Virginia Davis, senior in apparel design and production, said the crowd included women and men of various backgrounds.
“It was so diverse,” Davis said. “There were so many different people there. It’s not just about women. Everyone was represented. There was a feeling of community and solidarity.”
Despite the large crowd and intimidating atmosphere, Hunter Rose, senior in social sciences, said she grew more comfortable at the march.
“When we got to the march, we came in through the backside, then we went to the front, coming around the corner,” Rose said. “Then we saw and heard thousands of people with signs. I felt myself drawn forward and I just started crying. I was so moved by the energy that was there.”
Rose said she was initially concerned there would be violence.
“I was kind of scared there would be protests against us, or riots or violence, but none of that showed,” Rose said. “It was about support, love, solidarity, recognition and acceptance.”
Moore said she was glad the march also raised concern for issues affecting other groups.
“One major theme was intersectionality,” Moore said. “At the national level, I hope it will bring together all these groups that aren’t being heard. Like Black Lives Matter, the Native American water defenders and LGBTQ. You see them separately, but all these issues are tied together. Hopefully, this will tie together the groups.”
Annabelle Frese, junior in apparel and textiles, said the march highlighted the need for greater unity among cultural movements.

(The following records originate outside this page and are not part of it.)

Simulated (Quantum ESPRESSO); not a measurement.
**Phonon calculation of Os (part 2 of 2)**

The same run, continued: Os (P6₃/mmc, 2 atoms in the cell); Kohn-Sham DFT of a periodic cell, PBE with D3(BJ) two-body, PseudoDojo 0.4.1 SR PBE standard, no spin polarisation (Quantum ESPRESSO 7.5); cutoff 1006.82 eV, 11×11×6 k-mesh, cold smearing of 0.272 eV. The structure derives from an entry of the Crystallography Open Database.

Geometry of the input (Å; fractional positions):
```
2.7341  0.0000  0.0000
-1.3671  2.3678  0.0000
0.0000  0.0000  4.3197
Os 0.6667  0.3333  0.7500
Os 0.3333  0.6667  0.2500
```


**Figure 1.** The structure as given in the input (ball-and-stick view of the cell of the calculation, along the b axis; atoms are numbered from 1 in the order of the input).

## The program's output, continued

“People were asking, ‘Are we going to see you nice white women at the next (Black Lives Matter) rally?'” Frese said. “And I really hope that happens. We need to be supportive and have other movement’s backs. We need to be there for them in every way.”
Reeves-DeArmond said she felt empowered to be part of a worldwide group.
“We united to make our voices known and hear the strength of our collective,” Reeves-DeArmond said. “There’s something very powerful about physically standing in a group, cheering when you hear your interests represented and expressing your interests.”